Not just the Constitution, either. Other contemporary writings - the Federalist Papers, etc. - are often quote-mined to determine "intent". As you identify, these offer a lot of opportunities to pick and choose stuff in favor of whatever ideological decision you'd like to make.


Conservative judges have no problem with legislation from the bench when they're the ones doing it. Again, they pretend to use an impartial "originalist" principle when decision-making but cherry-pick the "original" texts they use or ignore them when they would lead to ruling in a way conservatives don't like.

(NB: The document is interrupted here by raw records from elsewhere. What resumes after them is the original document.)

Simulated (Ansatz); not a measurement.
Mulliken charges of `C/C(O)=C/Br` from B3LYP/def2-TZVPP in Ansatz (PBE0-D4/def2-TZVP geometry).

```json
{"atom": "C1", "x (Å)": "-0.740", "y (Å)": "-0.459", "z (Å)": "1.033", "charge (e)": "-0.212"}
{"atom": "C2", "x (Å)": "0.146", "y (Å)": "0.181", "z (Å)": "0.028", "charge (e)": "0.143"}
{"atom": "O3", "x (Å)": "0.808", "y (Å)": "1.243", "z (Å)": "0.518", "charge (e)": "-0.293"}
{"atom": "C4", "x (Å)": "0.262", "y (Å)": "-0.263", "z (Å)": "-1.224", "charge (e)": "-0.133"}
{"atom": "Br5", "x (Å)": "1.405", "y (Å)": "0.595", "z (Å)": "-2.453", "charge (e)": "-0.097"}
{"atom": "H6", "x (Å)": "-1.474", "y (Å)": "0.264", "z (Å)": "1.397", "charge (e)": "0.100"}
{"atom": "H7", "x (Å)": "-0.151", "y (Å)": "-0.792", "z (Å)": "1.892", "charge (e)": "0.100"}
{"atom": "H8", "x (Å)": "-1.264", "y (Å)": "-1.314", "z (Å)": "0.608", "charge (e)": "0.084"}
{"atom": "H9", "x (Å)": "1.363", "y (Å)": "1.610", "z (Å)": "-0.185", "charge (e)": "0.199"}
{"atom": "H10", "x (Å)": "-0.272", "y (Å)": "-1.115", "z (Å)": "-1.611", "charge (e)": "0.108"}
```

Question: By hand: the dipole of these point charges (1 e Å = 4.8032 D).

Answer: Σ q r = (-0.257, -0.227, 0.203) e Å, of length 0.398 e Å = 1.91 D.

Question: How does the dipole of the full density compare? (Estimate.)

How is it "originalist" to take the 2nd Amendment, which refers to "well regulated Militia," and using it to say there's a Constitutional right to owning a handgun for personal protection (without safety requirements like a trigger lock or safe)? It's not, yet that's what conservatives decided, specifically Scalia in his majority opinion in District of Columbia v. Heller.


How many of Scalia’s opinions have you actually read?

Humans are not perfect, and I think all judges can delude themselves with motivated reasoning at times, and all judges have some bad opinions, but having read many SCOTUS opinions, Scalia always struck me as one of the more logical and thoughtful members of the court.


>How is it "originalist" to take the 2nd Amendment, which refers to "well regulated Militia," and using it to say there's a Constitutional right to owning a handgun for personal protection...?

The relation between the operative clause and the prefatory clause is that, historically, kings had effectively destroyed the militia by forbidding the keeping or bearing of arms. Justice Scalia's opinion in Heller cites a great deal of evidence that the original public meaning of the phrase "the right to keep and bear arms" included keeping and bearing arms for individual self-defense.


How can one be an originalist and ignore half of the sentence, "A well regulated Militia, being necessary to the security of a free State,"? A law requiring a trigger lock does not infringe on the forming of militia or maintaining the security of a free State.

Conservative judges, including Scalia, generally don't claim that all arms regulation is unconstitutional, they don't claim everyone has a right to own RPGs. I don't like where they draw the lines and don't think they have good reasoning for where they draw them.


Because grammatically (then or now), that part of the sentence doesn't limit the independent clause--"the right of the people to keep and bear Arms, shall not be infringed."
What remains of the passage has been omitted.